Well, people tend to use GCC because the competition (in the open source world) is inferior. By GCC being superior, I mean in a Microsoft sort of way: all of the extensions to the languages and dependence upon the GNU tool chain to build software tends to make it difficult to drop in a third party product.
Oddly enough, one of the big reasons why I use Windows is PuTTY. Even when I do use OpenSSH, I learned how to use most of the features on PuTTY. PuTTY has better documentation, a simpler interface (i.e. no need to pull out vi to edit config files or deal with long command line parameters), and seems to behave with non OpenSSH servers better.
Oddly enough, one of the big reasons why I use Windows is PuTTY. Even when I do use OpenSSH, I learned how to use most of the features on PuTTY. PuTTY has better documentation, a simpler interface (i.e. no need to pull out vi to edit config files or deal with long command line parameters), and seems to behave with non OpenSSH servers better.
PuTTY is available for Linux, *BSD, Windows, and more. Why would you use Windows just for a terminal app when that same app runs on more than just Windows?
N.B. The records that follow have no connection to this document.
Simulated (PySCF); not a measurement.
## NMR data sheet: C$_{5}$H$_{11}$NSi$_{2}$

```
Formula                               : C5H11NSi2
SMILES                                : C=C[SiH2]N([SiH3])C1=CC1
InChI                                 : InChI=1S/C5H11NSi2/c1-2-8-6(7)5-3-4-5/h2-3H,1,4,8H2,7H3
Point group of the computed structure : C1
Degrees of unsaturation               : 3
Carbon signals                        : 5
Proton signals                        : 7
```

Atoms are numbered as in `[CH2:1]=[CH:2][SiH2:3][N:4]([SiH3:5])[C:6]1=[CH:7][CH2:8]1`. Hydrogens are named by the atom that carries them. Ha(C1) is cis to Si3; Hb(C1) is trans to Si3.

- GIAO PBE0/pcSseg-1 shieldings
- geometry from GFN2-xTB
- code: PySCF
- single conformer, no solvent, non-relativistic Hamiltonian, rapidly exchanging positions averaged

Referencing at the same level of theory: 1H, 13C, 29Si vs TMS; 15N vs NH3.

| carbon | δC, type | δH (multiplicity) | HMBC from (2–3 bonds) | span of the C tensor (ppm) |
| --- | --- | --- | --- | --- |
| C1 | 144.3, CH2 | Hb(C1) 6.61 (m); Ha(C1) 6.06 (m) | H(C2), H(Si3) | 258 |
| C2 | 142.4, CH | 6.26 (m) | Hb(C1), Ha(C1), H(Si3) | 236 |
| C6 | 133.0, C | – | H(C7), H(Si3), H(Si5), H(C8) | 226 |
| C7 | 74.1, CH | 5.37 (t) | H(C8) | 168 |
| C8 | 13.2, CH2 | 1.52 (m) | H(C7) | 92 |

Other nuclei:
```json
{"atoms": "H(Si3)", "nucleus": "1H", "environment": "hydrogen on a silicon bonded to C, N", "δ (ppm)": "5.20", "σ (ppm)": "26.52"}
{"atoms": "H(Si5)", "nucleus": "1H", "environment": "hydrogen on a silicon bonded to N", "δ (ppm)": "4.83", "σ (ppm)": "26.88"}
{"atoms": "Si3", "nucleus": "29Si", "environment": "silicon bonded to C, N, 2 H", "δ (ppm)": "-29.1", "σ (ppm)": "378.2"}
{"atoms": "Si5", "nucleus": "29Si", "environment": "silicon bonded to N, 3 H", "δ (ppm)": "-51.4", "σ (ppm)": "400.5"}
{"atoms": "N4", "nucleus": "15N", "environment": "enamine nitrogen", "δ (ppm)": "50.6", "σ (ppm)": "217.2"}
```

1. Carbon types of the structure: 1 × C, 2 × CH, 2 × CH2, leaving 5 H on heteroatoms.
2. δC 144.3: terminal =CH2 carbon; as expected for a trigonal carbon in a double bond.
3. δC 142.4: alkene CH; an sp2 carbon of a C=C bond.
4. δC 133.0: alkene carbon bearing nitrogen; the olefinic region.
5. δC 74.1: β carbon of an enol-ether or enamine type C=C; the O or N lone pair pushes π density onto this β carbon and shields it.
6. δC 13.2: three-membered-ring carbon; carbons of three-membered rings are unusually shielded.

Problem with PuTTY is that it uses the Windows registry to store just about everything. Makes it very inconvenient to use on a USB stick. Newer versions tend to use the registry less, but you still leave tracks on every computer you connect from. Not exactly a security conscious development method.





Member since:
2006-03-12
The near monopoly of OpenSSH is not uncontested by open source alternatives, they are all just significantly inferior to the OpenBSD ssh suite.